Sunday’s Chicago Tribune published a column by the Pulitzer Prize-winning columnist Mary Schmich, entitled Where do we find relief in a relentlessly jangling world? It resonated with me. Clearly, she and I live in the same news-soaked environment. My guess is that you do too.
It’s relentless, isn’t it?
When you read the sentence above, what popped to mind? What is the “it” that just won’t stop, that won’t give you a break, that makes it hard to breathe and think?
Part of “it,” she thinks, might be the current spate of fear-inducing news topics – to which each of us can add our own deadlines and anxieties. “Fear,” she writes, “makes everything seem more relentless.” Then she adds that our incessant connectedness likely contributes to a sense of being trapped by it all.

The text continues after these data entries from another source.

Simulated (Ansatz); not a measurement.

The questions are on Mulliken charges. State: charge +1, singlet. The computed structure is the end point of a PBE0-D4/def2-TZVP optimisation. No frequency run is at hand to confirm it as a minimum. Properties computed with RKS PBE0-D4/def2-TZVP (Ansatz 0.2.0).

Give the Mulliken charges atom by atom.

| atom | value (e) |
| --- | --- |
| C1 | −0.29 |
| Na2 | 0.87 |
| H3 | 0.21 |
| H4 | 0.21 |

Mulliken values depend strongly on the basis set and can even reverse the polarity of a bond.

On her way to a suggested coping mechanism, Schmich remembers reading an article that cited the psychological benefits of partitions on airplanes, those drapes that separate first class from economy. Allegedly, they give us folks in coach the illusion of space, the impression that we’re not trapped, the possibility of having someplace to go that isn’t Seat 32E.
Schmich thinks we need to figure out how to provide our own partitions in order to occasionally screen out the relentlessness of life. I can’t agree more.
Among the many benefits of my work here at Valpo is the break that I am obliged to take every weekday morning at 10 a.m. Granted, Morning Prayer is not required, but let’s face it, I’m a pastor on this campus. Prayer and worship are supposed to be my thing. How weird would it be if I sat in my office answering email while the people gathered right next door?
So, even though I, like most people on campus, don’t have any direct responsibilities to make Morning Prayer happen (I have dedicated and talented colleagues that serve in that way), I feel obligated to leave my desk in the Helge Center at 9:55 every day that I’m on campus and head over to the Chapel.
It’s such a blessing.
I know that some on campus are constrained by their responsibilities from taking this break with me. I get that. But for those who are not, allow me to suggest that if you’re feeling “jangled” as Mary Schmich describes it, 20 minutes daily might be part of the solution.
It’s easy. We walk over, we sit down and the praying and singing start happening around us. For a few minutes in the middle of the morning, there’s nothing else going on.
I’ve even taken to going without my phone. It’s weird, but it’s good.